13 May 2007

The Solar Conveyor Belt, Sunspots, and Climate

NASA has found that the "solar conveyor belt", which is intimately connected with future sunspot cycles, has slowed significantly. This slowing points to a long and weak sunspot cycle, peaking in the early 2020s.
The Sun's Great Conveyor Belt has slowed to a record-low crawl, according to research by NASA solar physicist David Hathaway. "It's off the bottom of the charts," he says. "This has important repercussions for future solar activity."

see captionThe Great Conveyor Belt is a massive circulating current of fire (hot plasma) within the Sun. It has two branches, north and south, each taking about 40 years to perform one complete circuit. Researchers believe the turning of the belt controls the sunspot cycle, and that's why the slowdown is important.

...."Normally, the conveyor belt moves about 1 meter per second—walking pace," says Hathaway. "That's how it has been since the late 19th century." In recent years, however, the belt has decelerated to 0.75 m/s in the north and 0.35 m/s in the south. "We've never seen speeds so low."

According to theory and observation, the speed of the belt foretells the intensity of sunspot activity ~20 years in the future. A slow belt means lower solar activity; a fast belt means stronger activity. The reasons for this are explained in the Science@NASA story Solar Storm Warning.

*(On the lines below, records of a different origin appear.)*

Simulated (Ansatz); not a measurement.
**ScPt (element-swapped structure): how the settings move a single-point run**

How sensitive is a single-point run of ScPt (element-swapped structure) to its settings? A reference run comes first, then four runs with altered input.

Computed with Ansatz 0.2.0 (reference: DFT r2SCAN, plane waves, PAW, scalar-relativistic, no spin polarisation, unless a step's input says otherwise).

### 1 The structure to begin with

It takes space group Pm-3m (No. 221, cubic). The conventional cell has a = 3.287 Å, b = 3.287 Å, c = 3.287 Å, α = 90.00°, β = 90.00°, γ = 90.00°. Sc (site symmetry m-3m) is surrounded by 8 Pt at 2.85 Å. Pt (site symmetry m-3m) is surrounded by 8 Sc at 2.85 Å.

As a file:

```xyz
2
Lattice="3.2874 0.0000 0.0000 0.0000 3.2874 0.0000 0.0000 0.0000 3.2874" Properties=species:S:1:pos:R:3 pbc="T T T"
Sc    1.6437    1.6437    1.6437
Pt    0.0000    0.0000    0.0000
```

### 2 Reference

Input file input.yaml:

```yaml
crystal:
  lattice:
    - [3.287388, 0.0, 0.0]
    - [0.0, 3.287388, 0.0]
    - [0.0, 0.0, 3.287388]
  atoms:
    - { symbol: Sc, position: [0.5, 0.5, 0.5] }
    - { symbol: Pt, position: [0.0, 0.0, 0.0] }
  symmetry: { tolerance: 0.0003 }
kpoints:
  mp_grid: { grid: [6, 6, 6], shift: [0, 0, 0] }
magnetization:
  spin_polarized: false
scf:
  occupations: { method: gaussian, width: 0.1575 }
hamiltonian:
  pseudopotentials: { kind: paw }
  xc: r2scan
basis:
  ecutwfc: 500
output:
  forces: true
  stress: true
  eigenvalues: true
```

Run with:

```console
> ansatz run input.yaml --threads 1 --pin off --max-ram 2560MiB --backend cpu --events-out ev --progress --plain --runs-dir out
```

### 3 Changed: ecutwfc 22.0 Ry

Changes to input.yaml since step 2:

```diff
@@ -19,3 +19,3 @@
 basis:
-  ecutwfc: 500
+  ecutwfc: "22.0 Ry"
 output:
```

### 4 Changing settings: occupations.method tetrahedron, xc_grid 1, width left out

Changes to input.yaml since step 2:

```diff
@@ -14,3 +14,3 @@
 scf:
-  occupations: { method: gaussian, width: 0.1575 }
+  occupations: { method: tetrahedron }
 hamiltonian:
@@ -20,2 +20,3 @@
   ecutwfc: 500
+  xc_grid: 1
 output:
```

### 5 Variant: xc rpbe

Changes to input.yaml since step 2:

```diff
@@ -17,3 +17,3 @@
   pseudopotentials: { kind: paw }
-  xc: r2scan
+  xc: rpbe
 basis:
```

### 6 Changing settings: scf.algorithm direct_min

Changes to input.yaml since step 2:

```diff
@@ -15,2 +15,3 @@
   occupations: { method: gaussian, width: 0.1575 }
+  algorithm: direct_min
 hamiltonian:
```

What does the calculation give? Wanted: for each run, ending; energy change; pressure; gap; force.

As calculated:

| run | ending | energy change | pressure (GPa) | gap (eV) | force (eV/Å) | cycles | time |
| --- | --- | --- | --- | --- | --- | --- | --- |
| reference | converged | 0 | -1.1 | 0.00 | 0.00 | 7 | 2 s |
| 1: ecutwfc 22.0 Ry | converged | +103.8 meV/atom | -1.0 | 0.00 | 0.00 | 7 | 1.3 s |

"The slowdown we see now means that Solar Cycle 25, peaking around the year 2022, could be one of the weakest in centuries," says Hathaway.
Source

The relationship between cycle length and Earth temperatures is not well understood. Lower-than normal temperatures tend to occur in years when the sunspot cycle is longest, as confirmed by records of the annual duration of sea-ice around Iceland. The cycle will be longest again in the early 2020's.
Source

We know that the IPCC approach to climate is ludicrously myopic and inadequate. We know this because the metric most commonly referenced by IPCC reports--surface temperatures--is logically the wrong metric to use for measuring Terran heat content.
The IPCC SPM conclusion that “warming of the climate system is unequivocal” is wrong as it ignores the lack of such warming in recent years by these other metrics of climate system heat changes. Their focus on the global average near surface temperature trends neglects to report that there are major issues with the robustness of this climate metric of global warming as reported in the papers cited in

Pielke Sr., R.A., C. Davey, D. Niyogi, S. Fall, J. Steinweg-Woods, K. Hubbard, X. Lin, M. Cai, Y.-K. Lim, H. Li, J. Nielsen-Gammon, K. Gallo, R. Hale, R. Mahmood, R.T. McNider, and P. Blanken, 2007: Unresolved issues with the assessment of multi-decadal global land surface temperature trends. J. Geophys. Res. in press,

many of which were available to the writers of the IPCC SPM but conveniently ignored. At the very least, the lack of recent tropospheric warming and stratospheric cooling in the RSS data and the warming claimed for the near surface air temperatures conflicts with the multi-decadal global climate models in terms of how these temperatures are predicted to change.
Source

Hat tip Cuanas and M. Simon


One of my favorite bloggers recently asked for me to prove that human released CO2 is not responsible for "global warming." Such a demand is prima facie evidence of lack of training in causation and epistemology. Yet the blogger in question is undeniably talented, intelligent, and broad in outlook.

Of course, youth and inexperience may account for much of the inability of the public to sort through evidence and reasoning that deals with such issues as CAGW. But what about the masses of older people who are easily swayed by the media, and by special-interest science? What excuse do they have? Public school education? Post modernist scrambled brains?

Anyway, recent research suggests a link between solar magnetic activity and cosmic ray penetration into earth's atmosphere. Further, this research suggests that increased cosmic ray penetration leads to increased cloud cover, and decreasing solar heating effect.

A curious phenomenon, which I have been rather slow to take seriously--yet it certainly bears watching. Certainly if cosmic ray penetration can affect speciation and extinction of life forms on earth, it is not a great stretch to think they could also affect cloud formation and climate. We shall see.